Thanks for sharing @thesteve0, I carefully read your arguments and I find them very reasonable.
I think the counterproof you are asking are too weak, though.
For example, in Principle of right to inspect, for certain models it’s quite easy to “demonstrate multiple biases in a model without having access to the data” and it has already been done several times in the past.
It’s a weak counterproof because being able to identify some bias is not equivalent to being able to identify all bias in the model. To be able to identify all bias in the model you need to have access to the whole dataset.
A better counter-proof would be to demonstrate that it’s always possible to identify all the bias in the model without access to the data used to create it.
In Principle of right to modify, you say that “exact match may not be possible due to the randomness in the fitting process”, but any source of randomness can be recorded and reproduced
As for you argument about “field of use restriction” I think it’s very interesting and I’d like to reason with you about the definition I proposed before, that I think would address the issue.
In particular, for the source data it stated
Source Data: All the data used to train the system must be available for use by the public either under licenses that comply with the Open Source Definition or under the same legal terms that allowed their use to train the system in the first place, so that a skilled person can recreate an exact copy of the system using the same data.

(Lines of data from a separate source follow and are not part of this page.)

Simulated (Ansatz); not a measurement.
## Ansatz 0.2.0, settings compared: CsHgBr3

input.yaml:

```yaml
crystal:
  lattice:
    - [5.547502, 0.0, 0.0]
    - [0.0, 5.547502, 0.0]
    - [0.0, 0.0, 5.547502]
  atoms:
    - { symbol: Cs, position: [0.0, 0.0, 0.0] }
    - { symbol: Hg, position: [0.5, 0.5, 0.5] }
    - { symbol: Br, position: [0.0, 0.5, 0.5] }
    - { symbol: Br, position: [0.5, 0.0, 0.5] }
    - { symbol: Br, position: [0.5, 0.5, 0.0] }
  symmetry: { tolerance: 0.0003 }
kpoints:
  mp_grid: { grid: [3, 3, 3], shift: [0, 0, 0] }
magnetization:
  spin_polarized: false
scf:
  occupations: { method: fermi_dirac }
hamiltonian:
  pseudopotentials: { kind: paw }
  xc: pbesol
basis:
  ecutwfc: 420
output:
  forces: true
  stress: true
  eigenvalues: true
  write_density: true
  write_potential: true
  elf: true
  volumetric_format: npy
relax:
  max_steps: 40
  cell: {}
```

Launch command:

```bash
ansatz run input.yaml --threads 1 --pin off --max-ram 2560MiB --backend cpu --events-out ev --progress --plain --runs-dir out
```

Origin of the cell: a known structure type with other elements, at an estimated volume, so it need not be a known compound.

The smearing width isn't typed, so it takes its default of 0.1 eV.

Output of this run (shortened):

Requiring data to “be available” instead of being “made available” removes legal uncertainly around distribution of data, and “by the public” imply “free and public access to the data”.
I don’t care much about the wording (and I’m neither a native English-speaker nor a lawyer), so I think we could and should improve that definition (“must”? “shall”? ) and change whatever suit.
But do you think that such definition would address your concerns? How would you improve it? Can you propose a different and better formulation?